If the collector is unreachable, the export call times out, the batch is dropped, and the next tick starts fresh. No retry queue, no unbounded memory, no impact on Kafka produce/fetch latency.

Broker context becomes first-class Prometheus labels

Kafka invokes MetricsReporter.contextChange(MetricsContext) with cluster id, node/broker id, and Kafka version.

The plugin captures those values and attaches them as OTLP resource attributes. They surface as labels — kafka_cluster_id, kafka_node_id, or kafka_broker_id — on every series, so by(kafka_cluster_id, kafka_node_id) works in PromQL with zero extra wiring.

Ladies and gentlemen, meet `monedula-metrics-reporter`

monedula-metrics-reporter is an open source library that fulfills these requirements — and more.

It exports Kafka metrics directly over OTLP using gRPC or HTTP, supports Kafka 3.x and 4.x on Java 17+, and can also emit JVM runtime metrics on the same pipeline.

It also includes practical production features like:

metric allow-listing,
custom resource attributes,
TLS and mTLS configuration,
compression,
reporter self-monitoring metrics,
and support for both brokers and clients.

The reporter emits its own health metrics too, for example:

monedula_reporter_export_success_total,
monedula_reporter_export_failure_total,
monedula_reporter_export_duration_ms.

So if the collector pipeline breaks, you don’t just get silence. You get signals that the reporter itself is failing to export.

The project also ships with an easy-to-use quickstart that demonstrates the full flow with Kafka, the OpenTelemetry Collector, Prometheus, and Grafana. And because dashboards are part of the problem, it includes a curated set of ready-to-use Grafana dashboards that match the metrics produced by the plugin.
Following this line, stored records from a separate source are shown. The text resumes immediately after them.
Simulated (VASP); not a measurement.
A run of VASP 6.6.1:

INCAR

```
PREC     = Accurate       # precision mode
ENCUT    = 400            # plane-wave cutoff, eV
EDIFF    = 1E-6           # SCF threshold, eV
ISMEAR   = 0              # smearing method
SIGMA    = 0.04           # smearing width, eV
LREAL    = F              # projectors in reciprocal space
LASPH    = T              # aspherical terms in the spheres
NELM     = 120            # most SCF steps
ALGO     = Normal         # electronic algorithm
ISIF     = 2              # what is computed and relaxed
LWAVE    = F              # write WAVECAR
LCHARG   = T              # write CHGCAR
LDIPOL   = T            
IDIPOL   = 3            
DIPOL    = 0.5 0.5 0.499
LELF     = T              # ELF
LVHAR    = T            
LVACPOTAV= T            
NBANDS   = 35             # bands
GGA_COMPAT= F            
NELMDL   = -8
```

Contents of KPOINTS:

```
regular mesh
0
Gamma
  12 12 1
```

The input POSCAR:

You can find it on GitHub, build it locally, and test it with the quickstart. Prebuilt artifacts are coming soon.

If you find a bug or have a suggestion for improvement, feel free to create an issue on GitHub.

Summary

Kafka monitoring is harder than it should be because Kafka exposes metrics through two different metric systems, most production setups still rely on JMX, and every JMX-to-Prometheus mapping creates another compatibility layer between the broker, Prometheus, and Grafana dashboards.

monedula-metrics-reporter takes a different approach: it runs as a Kafka metrics reporter, exports metrics natively over OTLP, handles both Kafka metric registries, and ships with dashboards that match the emitted metrics.

So, do Kafka metrics have to be so difficult?

Hopefully not anymore.